Benchmarking cardano-tracer's new handle registry feature has been performed and evaluated. We're satisfied with seeing clear performance improvements along with cleaner code, and much better test coverage. Especially allocation rate and number of garbage collections (GC) could be significantly reduced, along with the CPU time required for performing GCs. This will allow for higher trace message throughput given identiacal system resources - plus less system calls issued to the OS in the process.

Furthermore, the new tracing system is getting improvements for its Prometheus output - like providing version numbers as metrics, or annotating metrics with their type - enhancing the output's overall utility.

UTxO Growth

The performance workbench now supports profiles aimed at simulating UTxO growth both for a single node and an entire cluster. Additionally, simulating different RAM sizes in combination with specific UTxO set sizes is supported. For a single block producing node, the focus is on quick turnaround when running a benchmark, gaining insight into the node's RAM usage and possible impact on the forging loop.

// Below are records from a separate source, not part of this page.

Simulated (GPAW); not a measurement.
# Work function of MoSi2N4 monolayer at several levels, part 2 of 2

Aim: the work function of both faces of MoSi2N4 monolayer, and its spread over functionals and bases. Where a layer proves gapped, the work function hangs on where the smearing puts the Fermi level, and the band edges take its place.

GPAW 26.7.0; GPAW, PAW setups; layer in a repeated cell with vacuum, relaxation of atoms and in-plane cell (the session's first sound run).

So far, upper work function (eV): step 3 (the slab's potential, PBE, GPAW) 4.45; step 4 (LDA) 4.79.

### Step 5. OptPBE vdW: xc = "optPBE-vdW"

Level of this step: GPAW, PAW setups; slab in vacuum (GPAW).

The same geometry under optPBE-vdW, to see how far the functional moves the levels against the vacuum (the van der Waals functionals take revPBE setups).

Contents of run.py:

The cluster profiles enable capturing block diffusion metrics as well, however they require a much longer runtime. We can now successfully benchmark the node's behaviour when dealing with UTxO set sizes 4x - 5x of current mainnet, as well as a possible change in behaviour when operating close to phsyical RAM limit due to that.

Nomad cluster

Our backend now supports allocating and deploying Nomad jobs for multiple clusters simultaneously - all while keeping existing automations operational. We've taken special precautions a cluster, as seen by the backend, can be efficiently and easily modified to reflect newly deployed, or changed, hardware. Additionally, we've added support for host volumes inside a Nomad allocation - which will be needed for benchmarking UTxO-HD's on-disk solution.